Oh, the use of the passive voice, which denies Sappho agency in her own work (the poems were written on an island; who wrote them remains unspoken)! Oh, the strange notion that some “compilers” made them into classic poems—again, she doesn’t seem to have had anything to do with it! Were they immediately classic because they were written in the sixth century B.C.E., or are they classic now because they’re still around or because we call them so, or are they classic because someone compiled them “into…classic poems,” or what? The writer leaves us to ponder those questions. Perhaps the writer himself is unsure what “classic” means. They can certainly be referred to as “classical,” because they are writings from the long period of Greek and Roman civilization we call the “classical age.” Well, be that as it may. They’re classics today.

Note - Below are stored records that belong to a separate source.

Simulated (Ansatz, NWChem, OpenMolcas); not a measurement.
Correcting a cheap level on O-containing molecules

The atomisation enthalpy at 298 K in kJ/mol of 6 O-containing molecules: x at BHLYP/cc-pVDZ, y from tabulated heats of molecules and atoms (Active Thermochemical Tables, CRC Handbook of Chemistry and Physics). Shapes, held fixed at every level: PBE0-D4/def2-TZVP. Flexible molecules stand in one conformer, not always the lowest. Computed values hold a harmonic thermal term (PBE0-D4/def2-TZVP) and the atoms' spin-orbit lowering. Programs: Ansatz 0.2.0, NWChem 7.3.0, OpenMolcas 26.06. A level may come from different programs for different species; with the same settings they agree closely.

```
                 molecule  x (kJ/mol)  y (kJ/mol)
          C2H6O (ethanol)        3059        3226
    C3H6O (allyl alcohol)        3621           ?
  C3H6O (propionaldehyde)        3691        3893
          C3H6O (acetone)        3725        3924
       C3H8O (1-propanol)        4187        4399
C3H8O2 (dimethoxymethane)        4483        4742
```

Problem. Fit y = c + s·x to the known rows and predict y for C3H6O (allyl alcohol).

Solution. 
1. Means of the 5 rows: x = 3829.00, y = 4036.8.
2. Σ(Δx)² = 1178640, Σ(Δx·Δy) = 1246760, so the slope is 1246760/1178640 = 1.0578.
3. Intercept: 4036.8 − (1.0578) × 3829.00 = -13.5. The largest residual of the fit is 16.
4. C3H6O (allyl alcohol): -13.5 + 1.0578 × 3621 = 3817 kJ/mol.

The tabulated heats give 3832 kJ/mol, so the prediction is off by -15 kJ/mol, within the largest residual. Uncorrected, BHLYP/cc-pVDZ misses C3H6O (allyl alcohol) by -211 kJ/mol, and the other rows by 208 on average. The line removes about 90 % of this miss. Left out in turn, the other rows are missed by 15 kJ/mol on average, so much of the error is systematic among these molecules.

“Despite knowing not much about her,” besides being a remarkably awkward phrase, is a dangling modifier. Of course I knew what he meant to say: Despite the fact that we don’t know much about her…or despite our not knowing much about her. But the sentence as my student wrote it has no such nouns or pronouns to be described (modified) by the prepositional phrase: the only noun offered is “poems,” but surely he doesn’t mean to say her poems don’t know much about her. He goes on to say that the poems “speak volumes.” This in spite of not knowing much about their author, I guess.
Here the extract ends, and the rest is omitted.